Dec 19, 2019 | ANDREA SIX

To play a piece of music as it was conceived by the composer is a trend. But where can the rare historical instruments be found? The solution would be exact copies of the coveted originals. A team of Empa researchers is analysing such replicas with the aim of reproducing historical trombones with their typical sound.

Precious Originals: Early Romantic Bass, Tenor and Alto Trombone. The historical original (front) of a romantic trombone and an exact replica (middle) manufactured by the brass instrument maker Egger in Basel and a modern-day instrument (back). Typically, the sound corona of the historic German trombone is covered with fine engravings. Image: Empa

Musicians and conductors of the classical music scene demand it, and the Basel based instrument maker Rainer Egger wants to deliver replicas of Romantic trombones. These instruments are special because of their dark sound, which allows the symbolism to come into its own in the compositions of that time. Empa researchers are also involved in the Innosuisse project "The Sound of Brass" at the Bern University of the Arts, where they analyse the material and sound of the historical originals – and compare the results with the first replicas. The project aims to show how replicas can be produced that are equal in sound to historical instruments – or even surpass them.

What's that sound like? Interactive image with audio and video samples

Egger, the implementation partner of the project, has specialised in historically informed instrument making and wants to revive the "German Romantic Trombone" from the 19th century. Brahms, Mahler and Bruckner may have written their compositions for these trombones, to which contemporaries attested a "fabulously soft and full tone". "Today's trombones sound different," explains Egger. He is convinced that construction, material and manufacturing techniques are responsible for the unique sound. However, this has not yet been scientifically proven.

Music is in the air
This is how music becomes music: In order to create a sound in a trombone, the musician has to send his lips into hundreds of vibrations per second. These rapid pressure fluctuations continue wave-like in the S-shaped tube of the trombone, which measures a total of 2.4 meters. At the end, in the bell, the waves are partly thrown back again. This reflection causes a standing wave to build up in the trombone, creating resonance in the instrument and causing it to vibrate. As a result, tones are released from the bell.
Precise Caution

Empa researcher Martin Tuchschmid from the Empa Laboratory for "Joining Technologies and Corrosion" therefore investigated 64 romantic trombones. He used mobile energy dispersive X-ray fluorescence spectrometry to determine which materials instrument makers had worked with at the time – a non-destructive method used to investigate metallic materials in construction and industry. This resulted in a "material catalogue" that lists the alloys used in meticulous detail. For example, one learns that different parts of the trombone such as the wreath, bell and slide were often made of different materials. Brass, the reddish copper alloy tombak and nickel silver, a copper alloy with nickel and zinc, were frequently used. "The analyses resembled an archaeological excavation," says Tuchschmid. It was simply not known what the historical trombones were made of.

Warm, Dark, Gentle
Based on the Empa analyses and his experience, instrument maker Rainer Egger from Basel selected the most suitable material composition and rebuilt the old trombones by hand.

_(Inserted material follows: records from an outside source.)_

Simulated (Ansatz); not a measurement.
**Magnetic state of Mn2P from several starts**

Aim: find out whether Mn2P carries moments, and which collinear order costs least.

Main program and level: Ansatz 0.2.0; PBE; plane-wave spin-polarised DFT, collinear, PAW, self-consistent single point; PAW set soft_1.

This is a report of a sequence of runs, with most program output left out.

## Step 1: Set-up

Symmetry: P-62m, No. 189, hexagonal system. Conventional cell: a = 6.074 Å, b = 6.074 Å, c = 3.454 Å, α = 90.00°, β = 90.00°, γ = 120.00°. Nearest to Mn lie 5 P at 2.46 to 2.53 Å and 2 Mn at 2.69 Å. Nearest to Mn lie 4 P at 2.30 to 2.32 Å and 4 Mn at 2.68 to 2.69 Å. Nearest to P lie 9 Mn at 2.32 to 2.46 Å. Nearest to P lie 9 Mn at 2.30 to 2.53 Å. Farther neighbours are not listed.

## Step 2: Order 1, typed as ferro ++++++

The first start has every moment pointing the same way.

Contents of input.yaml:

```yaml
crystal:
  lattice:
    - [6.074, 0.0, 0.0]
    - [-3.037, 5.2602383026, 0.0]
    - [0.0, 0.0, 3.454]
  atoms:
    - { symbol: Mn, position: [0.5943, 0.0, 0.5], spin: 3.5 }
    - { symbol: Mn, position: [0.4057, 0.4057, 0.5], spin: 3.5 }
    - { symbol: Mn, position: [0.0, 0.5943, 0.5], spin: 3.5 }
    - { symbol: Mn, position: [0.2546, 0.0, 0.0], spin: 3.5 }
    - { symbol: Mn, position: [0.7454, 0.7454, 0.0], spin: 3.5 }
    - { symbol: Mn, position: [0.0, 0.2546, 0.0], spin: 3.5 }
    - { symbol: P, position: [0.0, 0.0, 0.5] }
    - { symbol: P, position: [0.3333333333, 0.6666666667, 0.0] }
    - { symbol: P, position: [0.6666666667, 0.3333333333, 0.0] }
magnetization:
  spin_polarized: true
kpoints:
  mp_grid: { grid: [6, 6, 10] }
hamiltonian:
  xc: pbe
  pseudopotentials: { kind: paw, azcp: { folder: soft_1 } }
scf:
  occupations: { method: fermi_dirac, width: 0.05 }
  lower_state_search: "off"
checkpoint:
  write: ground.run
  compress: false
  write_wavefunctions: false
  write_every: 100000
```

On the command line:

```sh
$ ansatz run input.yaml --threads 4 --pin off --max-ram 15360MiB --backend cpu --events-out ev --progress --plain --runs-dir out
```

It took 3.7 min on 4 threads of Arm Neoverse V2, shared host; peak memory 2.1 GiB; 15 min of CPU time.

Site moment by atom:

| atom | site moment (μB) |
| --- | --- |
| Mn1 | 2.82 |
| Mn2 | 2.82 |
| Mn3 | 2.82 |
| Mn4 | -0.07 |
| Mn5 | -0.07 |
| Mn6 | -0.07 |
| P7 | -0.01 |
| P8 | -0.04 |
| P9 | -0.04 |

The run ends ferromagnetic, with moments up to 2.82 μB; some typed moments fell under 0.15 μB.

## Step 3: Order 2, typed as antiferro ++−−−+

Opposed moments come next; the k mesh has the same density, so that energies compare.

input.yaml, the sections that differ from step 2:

Instrument maker Egger then selected suitable materials and rebuilt the trombones by hand. Egger's hypothesis: The replicas should sound warmer, darker and softer than modern instruments. This can be physically measured in the form of sound frequencies and amplitudes. To ensure that the sound in such experiments is not influenced by the musician's playing technique, Egger, together with experts from Empa's Acoustics and Noise Reduction Department, also developed a device that stimulates the air column in the trombone in a controlled manner.

The Empa researchers analysed the sound of the replicas and originals in a low-reflection laboratory. They used a scanning laser Doppler vibrometer to determine how the material behaved while playing. Their conclusion: material, production technique and design of the instrument have a clear influence on the sound and structural dynamics of the trombone. "For the first time, we were able to show that the standing sound waves in brass instruments interact with the material via resonances, which significantly influences playability and sound," explains Empa acoustic researcher Armin Zemp.

Like a jet
Empa researchers Armin Zemp (left) and Gwenael Hannema analyze the sound of the replicas and the historical originals in a special low-reflection sound laboratory using a scanning laser Doppler vibrometer. An "artificial player" was developed to analyze the sound of the instrument. The instrument stimulates the air column in the trombone in a reproducible and controlled manner. In this way, different examples can be compared.

But that's not all; the analyses also revealed indications for instrument making, such as the ideal position for the braces as well as specifications for the thermal treatment of the material. "When the sheet is annealed, internal stress is relieved. As a result, the sound of the trombone becomes much softer because the vibration behavior of the material changes," explains the acoustic researcher. With regard to material composition, the analyses showed that harder alloys with a higher zinc and nickel content result in instruments with higher sound power levels. "The overall sound of a trombone is influenced by many individual parameters. The new data can now be incorporated into historically informed instrument making," says Zemp.

The aim is to generate the typical historical sound with perfect replicas. Initial reactions from experts show that this tricky task is likely to succeed. Ian Bousfield, lecturer for trombone at the Bern University of the Arts, has already had the opportunity to play the first replicas at concerts with the Biel Solothurn Symphony Orchestra. "The audience thought that the replicas would sometimes even sound more expressive than the original," he says. He was initially skeptical as to whether the quality of a legendary romantic trombone could be recreated. "But after the analyses of the replicas, I'm sure we're on the right track."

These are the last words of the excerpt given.